Daniel Hemric: 2019 NASCAR Season Preview and Prediction

Driver of the No. 31 Chevrolet for Richard Childress Racing

It’s been a career of “almost” so far for Daniel Hemric, who takes the reins of the No. 31 Richard Childress Racing entry this season after the departure of veteran Ryan Newman. Hemric, who will be 28 when the season starts, has yet to win a race in a NASCAR national series.


Hemric has had two full seasons in both the Gander Outdoors Truck Series and the Xfinity Series, and by most metrics, he’s had success: an average finish of 11.1 in both series with a slew of top-5 and top-10 finishes along with earning five Xfinity poles, including four in 2018. Hemric’s points finishes are also impressive, with a seventh and sixth in his two years in Trucks and fourth and third in his two seasons in NXS. 

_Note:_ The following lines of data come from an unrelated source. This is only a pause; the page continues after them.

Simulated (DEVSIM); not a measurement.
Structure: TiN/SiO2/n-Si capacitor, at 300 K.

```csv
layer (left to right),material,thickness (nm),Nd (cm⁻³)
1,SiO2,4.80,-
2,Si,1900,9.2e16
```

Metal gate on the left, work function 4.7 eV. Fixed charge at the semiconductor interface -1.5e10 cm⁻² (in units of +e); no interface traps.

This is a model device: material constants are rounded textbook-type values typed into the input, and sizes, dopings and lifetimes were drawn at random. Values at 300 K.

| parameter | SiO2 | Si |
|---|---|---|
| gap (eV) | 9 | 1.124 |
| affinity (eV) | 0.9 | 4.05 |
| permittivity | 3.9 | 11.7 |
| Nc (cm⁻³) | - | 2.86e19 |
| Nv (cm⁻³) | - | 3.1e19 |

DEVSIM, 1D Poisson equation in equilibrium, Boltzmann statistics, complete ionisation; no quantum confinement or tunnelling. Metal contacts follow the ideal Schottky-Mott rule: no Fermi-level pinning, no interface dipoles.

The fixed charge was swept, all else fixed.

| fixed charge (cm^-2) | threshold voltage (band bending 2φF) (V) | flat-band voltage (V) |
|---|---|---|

It’s hard to pinpoint why Hemric hasn’t won. It could be as easy as his equipment. In his first full-time season in the Truck series, Hemric raced for Bob Newberry, an owner whose time in the sport was brief. And while his second year was with the more successful Brad Keselowski Racing, the team was just a notch below the series’ top rides — not by much, but coupled with an inexperienced youngster in the seat, a small deficiency can mean a lot. RCR’s NXS program had just one win in the two years Hemric drove its cars, and that went to Cup driver Austin Dillon. That makes it hard to determine whether Hemric is a driver who can’t quite close the deal or one who could be a star in the right ride.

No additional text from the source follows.